Reference and analysis

#	Source	Primary access	Format	Volume	Status
19	CRS reports	EveryCRSReport.com mirror + Congress.gov API	HTML / PDF / JSON	~10 GB DB + ~10 GB raw	schema-drafted (code shipped + verified; 23,092-report load 2026-05-08 lost when DO droplet destroyed 2026-05-10 — re-ingest pending OVHcloud provision)
20	GAO reports	gao.gov RSS + headed-browser scrape	HTML / PDF / RSS	~10-15 GB	schema-drafted
21	CBO cost estimates	cbo.gov RSS + headed-browser scrape	HTML / PDF / RSS	~1-2 GB	schema-drafted
22	Committee reports (formal explanations of bills)	GovInfo Bulk CRPT collection	XML / PDF	~3-5 GB	schema-drafted
23	Congressional Record (floor proceedings, daily digest, extensions of remarks)	GovInfo Bulk CREC collection	XML / HTML / PDF	~10-15 GB	schema-drafted
24	Statement of Administration Policy (SAP)	`unitedstates/statements-of-administration-policy` GitHub mirror	YAML / PDF	<500 MB	schema-drafted

Lobbying

#	Source	Primary access	Format	Volume	Status
25	Senate LDA filings (LD-1, LD-2, LD-203)	lda.gov API v1 (unified)	JSON	~3-5 GB	schema-drafted
26	House LDA filings	unified with Senate at lda.gov	JSON	—	schema-drafted

People metadata (best-effort)

#	Source	Primary access	Format	Volume	Status
27	Congressional staff directory (chiefs of staff, LDs, LAs, committee staff)	House.gov + Senate.gov + community contribution	HTML	<200 MB	schema-drafted (partial coverage)
28	Federal agency officials (heads, deputies, key staff)	Agency websites + USA.gov + Wikidata	HTML	<200 MB	schema-drafted (partial coverage)
29	Caucus memberships	Per-caucus scrape + Wikipedia	HTML	<50 MB	schema-drafted (partial coverage)

Taxonomy

#	Source	Primary access	Format	Volume	Status
30	Issue / topic taxonomy	Hand-curated Josh meta-taxonomy + LCSH backbone + per-source native taxonomies	YAML / JSON-LD	<100 MB	schema-drafted

Estimated v1 corpus total: ~80-110 GB raw / ~50-70 GB compressed. Larger than the original ~50 GB estimate because USC, Public Laws, Committee Reports, and the Congressional Record were missing from the original count.
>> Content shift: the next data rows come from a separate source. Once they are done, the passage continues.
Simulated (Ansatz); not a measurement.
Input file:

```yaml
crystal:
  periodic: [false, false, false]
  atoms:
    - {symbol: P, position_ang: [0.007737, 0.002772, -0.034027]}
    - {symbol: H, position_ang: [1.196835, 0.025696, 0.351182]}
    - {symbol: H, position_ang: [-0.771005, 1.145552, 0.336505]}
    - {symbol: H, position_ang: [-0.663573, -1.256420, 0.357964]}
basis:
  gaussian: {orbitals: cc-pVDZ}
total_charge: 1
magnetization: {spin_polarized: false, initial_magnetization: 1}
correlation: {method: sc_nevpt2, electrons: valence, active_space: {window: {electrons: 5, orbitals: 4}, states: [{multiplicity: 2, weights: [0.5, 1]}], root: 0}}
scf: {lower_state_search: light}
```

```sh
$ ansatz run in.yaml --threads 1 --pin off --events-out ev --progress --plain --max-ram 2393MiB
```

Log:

Accelerators (not sources, but used during ingestion)

unitedstates/congress — community-maintained scrapers, public domain (CC0). Massive head start for bills, members, votes.
eyecite — citation extraction library. Used to build the citation graph (bill ↔ USC, rule ↔ USC, doc ↔ doc).

Summary — v2 (deferred from v1)

Source	Reason for deferral
Reg.gov public comment text (full text)	Hundreds of GB to TBs; per-docket on-demand fetch instead.
FEC campaign finance (receipts, disbursements, PAC giving)	Useful for member-voting analysis; not in core v1 loop.
Federal contracts and solicitations (SAM.gov, USAspending, FPDS-NG)	Different market segment; possible v2/v3.
State legislative tracking (50 states)	Real per-state engineering work. v2; OpenStates as v1 stopgap pointer.
EU and international tracking	v3, hosted-first.
Member statements / press releases via per-office sites	Fragile. v1 ships floor statements via Congressional Record only.
Member social media (X, Bluesky, Truth Social)	Fragile, hostile platforms. v2 if at all.
District-to-address matching (Census TIGER/Line)	Useful but adds geo dependency. v2.
FARA filings (Foreign Agents Registration Act)	Different from LDA, valuable for embassy buyer segment. v2.
Member financial disclosure forms (House Clerk + Senate ECRD)	Privacy-sensitive area, not core to v1 loop. v2.
Treaties	Congress.gov API includes them; cheap to add later. v2.
Nominations (presidential nominees)	Confirmation hearings already covered; nomination records themselves v2.

Permanent non-scope

For clarity, sources Josh deliberately does not ingest:

News articles and editorial content (POLITICO Pro, E&E News, Bloomberg journalists, CQ, Roll Call) — different shape of product; aggregating editorial content isn't substrate work.
Westlaw / LexisNexis case law — different vertical (legal, not policy).
Industry research / private datasets — out of scope; partner if needed.
Local government / school board tracking — out of scope; the per-jurisdiction discovery cost makes it a different shape of product.
Grassroots messaging deliverability — different product entirely; integrate, don't compete.
PAC management / FEC compliance — money-touching, regulatory liability.
Stakeholder CRM — out of scope; integrate with existing CRMs rather than build one.
Custom human-analyst research services (Oxford Analytica style) — different business.